More MarTech Tools, Less Market Consolidation?

  • by , Op-Ed Contributor, July 20, 2017
Scott Brinker’s annual Marketing Technology Landscape graphic is a reminder that the marketing and advertising technology ecosystem continues to grow at a startling rate. This year, five times as many marketing automation vendors were added to the chart than were subtracted.

There are now 212 companies in total, a 36% increase. Brinker notes that this is a strong sign against the consolidation that many experts have predicted. As he points out, if the market for these tools were really consolidating, would we see this much growth in 2017?  

In my estimation, there are two, more telling indicators that substantial consolidation across the marketing technology landscape is still in the distant future.
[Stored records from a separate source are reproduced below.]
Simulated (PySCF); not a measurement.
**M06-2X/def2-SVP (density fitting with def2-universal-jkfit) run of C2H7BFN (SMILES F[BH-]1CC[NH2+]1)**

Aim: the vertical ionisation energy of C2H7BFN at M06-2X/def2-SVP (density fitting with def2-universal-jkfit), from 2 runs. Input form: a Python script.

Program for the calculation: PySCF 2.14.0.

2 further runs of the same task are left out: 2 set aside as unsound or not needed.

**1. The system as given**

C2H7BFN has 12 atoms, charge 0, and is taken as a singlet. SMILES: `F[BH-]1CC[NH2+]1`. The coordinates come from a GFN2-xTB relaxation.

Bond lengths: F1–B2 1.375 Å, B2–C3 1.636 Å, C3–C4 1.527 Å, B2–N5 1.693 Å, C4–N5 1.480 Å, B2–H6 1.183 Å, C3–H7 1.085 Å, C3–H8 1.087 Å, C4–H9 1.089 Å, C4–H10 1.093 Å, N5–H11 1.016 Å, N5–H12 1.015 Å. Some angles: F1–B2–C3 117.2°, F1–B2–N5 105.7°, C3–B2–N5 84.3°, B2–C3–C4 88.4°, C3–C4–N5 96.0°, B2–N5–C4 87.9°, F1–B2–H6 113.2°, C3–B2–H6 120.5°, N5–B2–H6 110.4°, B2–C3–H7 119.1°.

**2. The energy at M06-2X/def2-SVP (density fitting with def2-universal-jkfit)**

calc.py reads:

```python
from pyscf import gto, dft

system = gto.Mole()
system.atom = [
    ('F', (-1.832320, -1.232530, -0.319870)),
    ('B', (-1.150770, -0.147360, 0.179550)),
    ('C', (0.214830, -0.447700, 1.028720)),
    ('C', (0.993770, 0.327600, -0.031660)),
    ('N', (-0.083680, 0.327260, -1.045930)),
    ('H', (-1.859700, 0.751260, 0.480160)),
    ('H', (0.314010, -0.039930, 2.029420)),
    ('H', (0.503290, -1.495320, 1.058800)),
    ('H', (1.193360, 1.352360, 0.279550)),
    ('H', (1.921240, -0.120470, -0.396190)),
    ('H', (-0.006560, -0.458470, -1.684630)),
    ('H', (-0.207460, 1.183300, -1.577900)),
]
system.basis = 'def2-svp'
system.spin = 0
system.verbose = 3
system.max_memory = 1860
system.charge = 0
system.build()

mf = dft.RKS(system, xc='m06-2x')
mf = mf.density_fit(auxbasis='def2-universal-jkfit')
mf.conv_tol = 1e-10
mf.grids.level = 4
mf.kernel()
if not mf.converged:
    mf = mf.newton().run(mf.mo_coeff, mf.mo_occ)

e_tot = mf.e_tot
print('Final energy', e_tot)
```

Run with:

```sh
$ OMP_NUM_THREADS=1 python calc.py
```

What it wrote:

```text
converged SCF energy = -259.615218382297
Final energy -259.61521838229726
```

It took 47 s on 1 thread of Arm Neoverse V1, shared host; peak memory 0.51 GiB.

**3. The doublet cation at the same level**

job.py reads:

Both Marketers and Investors are Driving Growth

As the automation category grew to over 200 players, the combined landscape of marketing and advertising technology expanded by 40%, to a whopping 5,381 vendors. Of those, only 7% are enterprises, and nearly half are “niche” players with less than $100 million in revenue. There are two key factors driving these numbers:

Investors:  While a rare few marketing technology players eventually do IPO or grow to the size of a large enterprise, the vast majority exit via an acquisition. This means that funding point solutions, with an eye towards a relatively quick exit, is an attractive investment for many investors.  And if you talk with investors, you’ll quickly see a palpable desire to ramping up their spend, with some estimating that 100x more money will be invested in the marketing space in the near future.
Marketers: End users, at both brands and agencies, have an insatiable desire for new approaches that, deliver the very latest forms of customer communication or interactions.  Even though many of these end users lack the skills to fully leverage the point solutions they’ve invested in, there is always a pull towards the new shiny object.

The truth of marketing is that every customer is unique, the journey from tire-kicker to brand advocate complex, and no single approach has been able to handle all. This is the reality driving innovation across the industry, and unless every consumer assimilates to a common personality, this will not change.

Yes, marketers seem overwhelmed by the vast array of technology available — but this is a cry for increased integration, not consolidation.

Consolidation is not Integration, and Marketers Need Integration

Brinker argues that the surge of automation players and vibrant ecosystem of niche players is a sign of sustained growth to come. While this certainly helps keep marketers at the forefront of new techniques, it’s not helping deliver better customer journeys.  Looking at the marketplace, it’s clear that consumers are demanding a better cross-channel experience.

This is not lost on marketers. As Gartner recently reported, a top CMO request is the integration of marketing tools to make various systems work together. Selecting a marketing cloud system might seem like an easy way to achieve this, yet this often fails to meet expectations because of slow innovation cycles and acquisition integrations to the cloud.

Consolidation slows innovation. Instead, marketers must look for new tools to meet the needs of the ever-increasing number of channels and ways of doing marketing. This explains the continued growth of tools and why the convergence and consolidation many have predicted isn’t happening.